I need to replace some value in a data-frame (with nested schema) with null
, I have seen this solution but it seems it only works for one
level nested schema.
My schema is something like this
root
......
......
......
|-- user: struct (nullable = true)
| |-- country: string (nullable = true)
| |-- id: string (nullable = true)
| |-- ip_address: string (nullable = true)
| |-- state: struct (nullable = true)
| | |-- level: long (nullable = true)
| | |-- session_id: string (nullable = true)
| | |-- xp: long (nullable = true)
What I wanted to do is replace user.state.level
and user.state.xp
with null
and keep the rest of my data frame untouched.

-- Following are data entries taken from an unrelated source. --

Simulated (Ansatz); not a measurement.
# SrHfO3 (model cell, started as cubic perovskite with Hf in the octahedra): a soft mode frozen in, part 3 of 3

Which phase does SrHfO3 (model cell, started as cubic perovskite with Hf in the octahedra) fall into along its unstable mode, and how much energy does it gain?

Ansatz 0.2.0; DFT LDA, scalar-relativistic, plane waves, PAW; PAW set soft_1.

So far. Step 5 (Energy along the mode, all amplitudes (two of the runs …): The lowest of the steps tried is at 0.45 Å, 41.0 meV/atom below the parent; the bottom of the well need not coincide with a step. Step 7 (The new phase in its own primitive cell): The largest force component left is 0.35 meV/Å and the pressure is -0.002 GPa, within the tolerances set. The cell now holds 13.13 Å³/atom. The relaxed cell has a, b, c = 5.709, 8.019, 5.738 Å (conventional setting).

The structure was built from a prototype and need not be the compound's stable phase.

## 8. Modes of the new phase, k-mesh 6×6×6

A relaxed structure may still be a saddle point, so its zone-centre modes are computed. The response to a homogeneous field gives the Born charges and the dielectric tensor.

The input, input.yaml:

Is there any way that I can achieve this?
If I follow this solution
val myUDF = udf((s:String) => {
null
})
val structCols: Array[org.apache.spark.sql.Column] = badVersion.select($"user.*")
.columns
.map(name => col("user."+name))
val newDF = badVersion.withColumn(
"user",
struct((structCols:+myUDF($"user.country").as("country")):_*)
)
It works for the country and replaces the value but if I do this for
val newDF = badVersion.withColumn(
"user",
struct((structCols:+myUDF($"user.country").as("country"):+myUDF($"user.state.level").as("state.level")):_*)
)
It's just gonna add state.level
as a new field